Copper futures fell the most in two weeks as a jump in inventories added to signs of ample supplies.
Stockpiles in warehouses monitored by the London Metal Exchange climbed 1.4 percent, the biggest increase since March 6. Copper has dropped 3.4 percent this year as inventories almost doubled and concern mounted that demand would slow in China, the world’s biggest user. The Asian nation cut bank reserve requirements on Monday in a bid to boost economic growth.
“A huge jump in the inventories shows the market is not tight, and that’s pushing prices lower,” Tai Wong, the director of commodity products trading at BMO Capital Markets Corp. in New York, said in a telephone interview. “Also, while today’s move by China is a positive step, people are hoping for more stimulus measures to boost demand.”
Copper futures for July delivery dropped 1.4 percent to settle at $2.73 a pound at 1:22 p.m. on the Comex in New York, the biggest decline for a most-active contract since March 31.

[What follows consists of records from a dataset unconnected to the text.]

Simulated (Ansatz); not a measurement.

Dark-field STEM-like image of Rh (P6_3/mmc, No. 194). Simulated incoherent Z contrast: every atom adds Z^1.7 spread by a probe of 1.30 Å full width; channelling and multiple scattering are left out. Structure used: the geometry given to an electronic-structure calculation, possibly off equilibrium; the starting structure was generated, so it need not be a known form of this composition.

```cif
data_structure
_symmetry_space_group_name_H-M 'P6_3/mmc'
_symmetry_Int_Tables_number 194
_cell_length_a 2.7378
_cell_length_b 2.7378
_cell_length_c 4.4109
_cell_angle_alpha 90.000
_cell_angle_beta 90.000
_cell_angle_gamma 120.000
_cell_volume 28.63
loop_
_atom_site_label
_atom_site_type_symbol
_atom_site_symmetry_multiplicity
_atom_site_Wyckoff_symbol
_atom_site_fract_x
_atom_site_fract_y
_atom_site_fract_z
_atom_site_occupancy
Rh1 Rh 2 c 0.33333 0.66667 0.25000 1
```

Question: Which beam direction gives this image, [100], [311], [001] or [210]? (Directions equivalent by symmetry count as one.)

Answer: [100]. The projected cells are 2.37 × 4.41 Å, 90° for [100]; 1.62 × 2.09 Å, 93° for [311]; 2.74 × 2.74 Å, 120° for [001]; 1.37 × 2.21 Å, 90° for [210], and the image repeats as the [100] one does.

Speculators cut their net-long positions in copper by 7.3 percent to 14,295 futures and options in the week ended April 14, according to Commodity Futures Trading Commission data.
China’s economy expanded 7 percent last quarter, the slowest pace since 2009.
On the LME, copper for delivery in three months fell 1.3 percent to $5,980 a metric ton ($2.71 a pound). Zinc, tin, aluminum and lead declined, while nickel climbed.